Last week SciDaily flooded its zone with findings from our ancient and dry moon: early magmas, and more-earlier magmas. Also Japan's JAXA landed a lander, but (I hear) upsidedown so they're shutting it down to save power before daylight can hit it.
Inb4 jokes about Australia's upcoming effort.
The magma formed those basalts which we see in 3.5 Gya; from iron and magnesium. (Granites feature on the side we don't see.) 3.5 Gya's when the iron, which is more common on Earth, got swapped with the magnesium. Also a lot of those basalts are high in titanium now.
Before 4 Gya that crust had more water. One Tara Hayden has found apatite (another joke I could hardly miss); on a natural lunar sample, brought to us by meteorite. Formerly we hadn't seen apatite in ancient "anorthosite" crustal rocks; this meteorite was anorthosite. These weren't from the basalts which be more-recent; they're from the liquid-moon phase.

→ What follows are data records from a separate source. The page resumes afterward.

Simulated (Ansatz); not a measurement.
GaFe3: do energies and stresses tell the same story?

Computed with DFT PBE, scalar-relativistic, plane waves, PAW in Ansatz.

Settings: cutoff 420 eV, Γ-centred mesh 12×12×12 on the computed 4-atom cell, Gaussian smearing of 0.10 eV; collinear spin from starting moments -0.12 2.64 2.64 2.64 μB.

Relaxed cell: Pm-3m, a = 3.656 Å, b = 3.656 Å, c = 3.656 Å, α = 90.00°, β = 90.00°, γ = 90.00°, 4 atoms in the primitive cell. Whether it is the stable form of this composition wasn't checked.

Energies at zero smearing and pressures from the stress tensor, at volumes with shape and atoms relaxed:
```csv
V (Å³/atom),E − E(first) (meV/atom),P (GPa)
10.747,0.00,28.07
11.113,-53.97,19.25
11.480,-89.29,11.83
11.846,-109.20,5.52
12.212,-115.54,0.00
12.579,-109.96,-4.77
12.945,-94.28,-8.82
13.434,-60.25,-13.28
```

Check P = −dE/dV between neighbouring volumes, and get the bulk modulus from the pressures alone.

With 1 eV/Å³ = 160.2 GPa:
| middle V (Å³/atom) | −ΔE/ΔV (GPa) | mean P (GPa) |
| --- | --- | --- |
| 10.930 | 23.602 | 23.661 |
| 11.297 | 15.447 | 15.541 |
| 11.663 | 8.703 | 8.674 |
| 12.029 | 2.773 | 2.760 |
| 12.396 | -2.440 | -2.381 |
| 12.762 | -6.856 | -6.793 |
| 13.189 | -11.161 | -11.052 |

Meanwhile we are also pondering dusty rocks. These might tell us something about the Moon's magnetism. You'll recall magnetic powder from this blog as of use, in partic'lar, for telling the (relative) age of some rubble.
JAXA were going for a magmatic part of the moon too. Let's hope it works! NASA, this side of the world, are still planning to visit features by rover.